Sunday, January 6, 2013
No More Buzzer Please
Anyway, as I was mocking 16 and 17 year-olds for missing free throws, the sound of the buzzer began to ignite some PTSD from my past high school basketball career. With a slight cold shiver I remembered the time I attempted to drive on a rather large girl in the paint, hoping to draw a foul, when all that occurred was me slamming into her and then slamming my head against the floor. After a few moments of lying on the ground, I got back up, continued playing, got a pass from my teammate and shot the ball directly into the stands. As the ball landed in the lap of an innocent spectator the buzzer rang and so did my head. Apparently, I was, how do you say, suffering from a brain concussion....so that was pretty awesome.
And then there was the time as a freshman, when the buzzer signified the end of my personal humiliation. What do I mean? Well, as a freshman I made varsity - which, before you get all impressed, actually meant I scored myself a prime seat at the end of the bench. So, there I sat, watching our team, who happened to be one of the best in the state, destroy opposing schools again and again. At first I used to love the smack down we, sorry I meant, they, would inflict on other teams, but then I started to dread the fourth quarter because inevitably it would go like this: We would be up by twenty of thirty points and my coach would start to sub. EVERYONE would be given some scrub time to run up the score and cause some meaningless fouls. And then, just when there was about 14 or 9 seconds left on the clock, my coach, Mr. White, who is actually a black man, would finally lean down the bench and grunt, "Soulier get in." Get in? And do what exactly? Stretch the refs and make sure they don't have any pulled muscles? Sweep the floor? Oh, wait, I know...inbound the freaking ball. I swear, it was like the guy waited for just the right moment to ensure I was going to be completely humiliated. And my poor parents. What were they supposed to do? Clap for their daughter, who's greatest contribution to the game was throwing the ball into play? You know a monkey could do the same thing?

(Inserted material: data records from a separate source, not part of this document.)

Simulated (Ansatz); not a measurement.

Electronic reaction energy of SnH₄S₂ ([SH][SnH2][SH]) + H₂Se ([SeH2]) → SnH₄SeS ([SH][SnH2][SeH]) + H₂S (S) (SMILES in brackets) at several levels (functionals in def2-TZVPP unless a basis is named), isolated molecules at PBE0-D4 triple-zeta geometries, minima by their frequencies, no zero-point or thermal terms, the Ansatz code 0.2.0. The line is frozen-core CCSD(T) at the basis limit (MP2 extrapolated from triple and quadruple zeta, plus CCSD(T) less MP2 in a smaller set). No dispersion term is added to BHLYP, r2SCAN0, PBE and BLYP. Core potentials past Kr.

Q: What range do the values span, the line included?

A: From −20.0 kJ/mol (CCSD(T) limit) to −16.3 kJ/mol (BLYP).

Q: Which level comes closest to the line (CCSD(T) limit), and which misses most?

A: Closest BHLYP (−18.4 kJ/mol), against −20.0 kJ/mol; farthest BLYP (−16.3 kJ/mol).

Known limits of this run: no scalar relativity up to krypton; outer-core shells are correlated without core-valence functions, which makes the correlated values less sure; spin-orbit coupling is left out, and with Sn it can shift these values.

So, there I would go - kneel next to the scorer's table, wait for the buzzer, point to some other idiot, who had to feel like a complete moron for getting taken out by the "inbounding girl," carelessly take the ball from the waiting ref, and just like a mindless zombie, throw the ball to another sad teammate. And then it would come...just as I was walking up the court...the buzzer...ringing like a shout of freedom from the rafters. Sometimes it would take 6 seconds for it to ring and other times my misery would be slightly prolonged, but when it came, oh how sweet the release of my humiliation it was.
So, beware friends. If you find me with my head between my legs during a basketball game, just know, I'm carrying some baggage.